Biomass protest to take place as huge log piles grow at sites including Minster

Campaigner Nik Mitchell at the huge Minster log pile Photo Nik Mitchell

Thanet Green Party members are organising a demo as part of an International Day of Action Against Big Biomass on Friday (October 21).

The demo will be held at the northern entrance to Discovery Park in Sandwich to directly protest against the biomass plant on site and to highlight the huge log piles stacked up at sites in Minster, at Wingham and at Discovery Park due to the biomass plant’s turbine being out of operation – causing a backlog.

The pile of logs at Minster is some 25ft tall and runs for around half a mile. It is the responsibility of Euroforest Ltd, the supplier for Kent Renewable Energy at Discovery Park.

The log storing requires planning permission but this is not in place for the site at Minster.

Thanet Green councillor Becky Wing visited the site and says she was shocked at the massive size of it.

She said: “After a quick google of government guidance on the storage of wood I reported it to both Thanet council planning and licensing departments on October 11. Planning officers investigated and confirmed that the site does require a planning application and the company now have 14 days to do this.”

Thanet council enforcement officers have told company Euroforest Limited that an application must be made.

A Thanet council spokesperson said: “Planning permission is required for the open storage of logs at Minster. Our Planning Enforcement team has been in contact with the company responsible, to request that they submit an application within a defined timescale.

“In line with our enforcement protocol, we aim to bring unauthorised developments back into the planning system. This is important to make sure that consultation can take place, and proposals can be properly considered.”

Photo Nik Mitchell

The £160million biomass plant opened in 2018 and bosses from Kent Renewable Energy say it generates 27MW of renewable electricity using locally sourced wood as fuel, which is the equivalent of supplying 50,000 homes and saving over 100,000 tons of CO2 every year.  The plant provides heat and power to the Discovery Park with the excess being exported to the local electricity grid.
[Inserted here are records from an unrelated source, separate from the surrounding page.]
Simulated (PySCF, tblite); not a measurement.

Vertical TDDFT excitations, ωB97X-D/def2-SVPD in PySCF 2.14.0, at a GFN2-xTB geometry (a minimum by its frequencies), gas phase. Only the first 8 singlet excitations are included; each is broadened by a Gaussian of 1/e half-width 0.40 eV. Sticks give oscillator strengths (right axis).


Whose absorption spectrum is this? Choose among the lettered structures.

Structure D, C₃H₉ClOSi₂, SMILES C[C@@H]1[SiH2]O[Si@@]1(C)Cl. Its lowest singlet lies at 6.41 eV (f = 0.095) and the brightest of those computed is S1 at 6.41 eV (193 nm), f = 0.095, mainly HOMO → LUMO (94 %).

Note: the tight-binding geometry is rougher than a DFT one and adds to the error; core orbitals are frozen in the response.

A statement from Kent Renewable Energy says: “Kent Renewable Energy (KRE) provides sustainable electricity to tens of thousands of homes in the South East, and sustainable heat and electricity to the 3,500 employees of the Discovery Park Life Sciences Park. According to the UK Government methodology, KRE’s operations result in Green House Gas emission saving of over 95% compared to the average unit of electricity used in the UK.

“All the wood that we use is sustainably sourced from managed woodlands in the UK in accordance with Forestry Stewardship Council controlled wood procedures; with around 70% coming from nearby Kent, Sussex, Hampshire & Surrey. We used a small proportion of wood from Estonia during our early operation. This amounts to 3% of our usage to date and is no longer part of our supply. Around 40-50% of the material we currently use is suffering from ash dieback and for every ash dieback tree that is removed, eight to twelve resilient native broadleaves saplings are planted in its place.

“Woodlands managed in line with Forestry Stewardship Council procedures ensure older trees are replaced with newly planted trees that remove more CO2 from the atmosphere faster as they grow – ensuring that our woodlands are as effective a carbon sink as they can be. As unmanaged woodlands grow older, the rate at which they absorb CO2 from the atmosphere slows and eventually they die, releasing the more potent greenhouse gas methane into the atmosphere as they decompose.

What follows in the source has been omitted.